Argument #4 The foreign player in the UAAP is an offshoot of the NCAA going wild on this.

Argument debunker: One can say that San Beda pushed this into overdrive as they found their way back into the championship picture when they brought in Sam Ekwe.

But there was one year when they went All-Filipino and still won the NCAA title so that argument doesn’t hold much water.

The best answer for the woes is – San Beda simply has a better and well-funded basketball program now and many of their best players opt to move to the more glamorous UAAP (aminin na natin at huwag na tayo magkunwari).

With all due respect, I found myself shaking my head that UP’s Ronnie Dizer proposed the removal of foreign players after lining up Alinko Mbah a few years ago and just recently, Moriah Gingerich. And early in this new millennium, didn’t the Fighting Maroons also had another foreign player in Brazilian Rob Bornancin?

I wonder if it is because Mbah didn’t pan out while Jean Mbe, Christian Sentcheu, Pippo Noundou, Anthony Hargrove, and Karim Abdul have all stayed long with their respective colleges.

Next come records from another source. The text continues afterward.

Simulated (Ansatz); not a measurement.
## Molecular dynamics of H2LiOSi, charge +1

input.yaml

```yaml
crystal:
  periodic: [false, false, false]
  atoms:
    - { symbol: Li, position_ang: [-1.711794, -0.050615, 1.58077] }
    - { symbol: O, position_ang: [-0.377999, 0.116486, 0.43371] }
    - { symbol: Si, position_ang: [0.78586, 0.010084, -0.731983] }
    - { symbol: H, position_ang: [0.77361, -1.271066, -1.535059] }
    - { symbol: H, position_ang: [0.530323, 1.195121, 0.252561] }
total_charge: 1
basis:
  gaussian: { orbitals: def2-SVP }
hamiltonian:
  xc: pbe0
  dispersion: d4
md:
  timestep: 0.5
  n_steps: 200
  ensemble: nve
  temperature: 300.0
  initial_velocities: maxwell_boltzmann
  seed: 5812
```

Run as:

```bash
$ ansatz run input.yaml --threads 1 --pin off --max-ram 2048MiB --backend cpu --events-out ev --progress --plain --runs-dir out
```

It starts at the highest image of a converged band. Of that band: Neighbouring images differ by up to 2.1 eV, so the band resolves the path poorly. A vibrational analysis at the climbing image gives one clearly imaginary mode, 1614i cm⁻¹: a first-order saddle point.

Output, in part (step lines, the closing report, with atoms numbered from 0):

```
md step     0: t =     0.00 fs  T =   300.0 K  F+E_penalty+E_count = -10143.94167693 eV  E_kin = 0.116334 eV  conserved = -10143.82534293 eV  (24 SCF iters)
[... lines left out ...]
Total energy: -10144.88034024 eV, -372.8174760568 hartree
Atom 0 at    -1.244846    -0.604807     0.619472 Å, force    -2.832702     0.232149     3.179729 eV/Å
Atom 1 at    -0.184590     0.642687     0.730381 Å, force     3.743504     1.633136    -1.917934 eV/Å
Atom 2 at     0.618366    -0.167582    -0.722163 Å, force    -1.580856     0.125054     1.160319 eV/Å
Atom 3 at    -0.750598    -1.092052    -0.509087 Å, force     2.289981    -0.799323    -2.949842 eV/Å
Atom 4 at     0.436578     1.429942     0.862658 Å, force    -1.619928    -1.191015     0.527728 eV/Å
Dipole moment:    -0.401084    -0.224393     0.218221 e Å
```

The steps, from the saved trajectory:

This isn’t a unique situation for the UAAP. You see, foreign players have been plying their trade in the UAAP for as long as the league has been around.

In the 1970s, the UST football team featured a Spanish striker in Joaquin Valdez. He is incidentally a priest now at the Dominican School. He led the Glowing Goldies to some UAAP titles. And those mid-1980s teams also had a few Middle Eastern footballers on the squad.

In the early 1980s, Anthony Williams was enrolled at FEU and he led the Tamaraws to several basketball titles. Several years ago, FEU’s football squad had a Korean midfielder several years ago in Sean Lee.

Former UP football player Stephen Lu says that in the early 1980s, there was an Italian student who nearly joined the Fighting Maroons. They also played a FEU team that had a few foreigners. But it was no big deal then and Lu doesn’t see why it should now.

In its first year in the UAAP, Ateneo fielded American center Kenny Wendling who only played in the first round. And there was Australian Zion Laterre and Americans by way of Faith Academy in Kirk Long and Vince Burke. Recently, the Ateneo Men’s Track and Field Team included Nigerian Itunu Kuku who won a couple of gold medals in Season 73. His father was a diplomat assigned to the Philippines.

The University of the East teams of the early new millennium had 6’8” Somalian Omar Ali but in spite of that, the Red Warriors, did not win a title. La Salle were the champions during those years. UE didn’t even make the Finals at all. And speaking of UE, when they hosted the opening program of Season 77, there were a couple of foreign students who took part in the palabas.

And there are more that I can list but that would be belaboring the obvious.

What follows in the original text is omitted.